Uncertainty of the white dwarf astrophysical gravitational wave background

¹ Department of Astrophysics/IMAPP, Radboud University, PO Box 9010 6500 GL Nijmegen, The Netherlands
² Institute of Astronomy, KU Leuven, Celestijnenlaan 200D, 3001 Leuven, Belgium
³ SRON, Netherlands Institute for Space Research, Niels Bohrweg 4, 2333 CA Leiden, The Netherlands

^⋆ Corresponding author; shofman.astro@gmail.com

Received: 15 July 2024
Accepted: 28 September 2024

Abstract

Context. The astrophysical gravitational wave background (AGWB) is a stochastic gravitational wave (GW) signal emitted by different populations of in-spiralling binary systems containing compact objects throughout the Universe. In the frequency range between 10⁻⁴ and 10⁻¹ hertz (Hz), it will be detected by future space-based gravitational wave detectors, such as Laser Interferometer Space Antenna (LISA). In a recent work, we concluded that the white dwarf (WD) contribution to the AGWB dominates that of black holes (BHs) and neutron stars (NSs).

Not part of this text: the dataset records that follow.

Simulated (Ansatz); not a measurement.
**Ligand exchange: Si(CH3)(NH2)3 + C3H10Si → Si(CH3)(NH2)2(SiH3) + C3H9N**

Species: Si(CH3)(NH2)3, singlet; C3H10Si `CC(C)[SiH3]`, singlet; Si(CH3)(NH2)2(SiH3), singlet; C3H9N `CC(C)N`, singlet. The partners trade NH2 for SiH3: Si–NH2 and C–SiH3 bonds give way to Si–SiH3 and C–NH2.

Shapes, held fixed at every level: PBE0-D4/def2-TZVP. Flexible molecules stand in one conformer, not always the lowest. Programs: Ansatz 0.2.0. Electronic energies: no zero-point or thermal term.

Aims. We aim to investigate the uncertainties of the WD AGWB that arise from the use of different stellar metallicities, star formation rate density (SFRD) models, and binary evolution models.

Methods. We used the code we previously developed to determine the WD component of the AGWB. We used a metallicity-dependent SFRD based on an earlier work to construct five different SFRD models. We used four different population models based on a range of common-envelope treatments and six different metallicities for each model.

Results. For all possible combinations, the WD component of the AGWB is dominant over other populations of compact objects. The effects of metallicity and population model are less significant than the effect of a (metallicity dependent) SFRD model. We find a range of about a factor of 5 in the level of the WD AGWB around a value of Ω_WD = 4 × 10⁻¹² at 1 mHz and a shape that is weakly dependent on the model.

Conclusions. We find the uncertainty for the WD component of the AGWB to be about a factor of 5. We note that there are other uncertainties that have an effect on this signal as well. We discuss whether the turnover of the WD AGWB at 10 mHz will be detectable by LISA and find it to be likely. We confirm our previous findings asserting that the WD component of the AGWB dominates over other populations, in particular, BHs.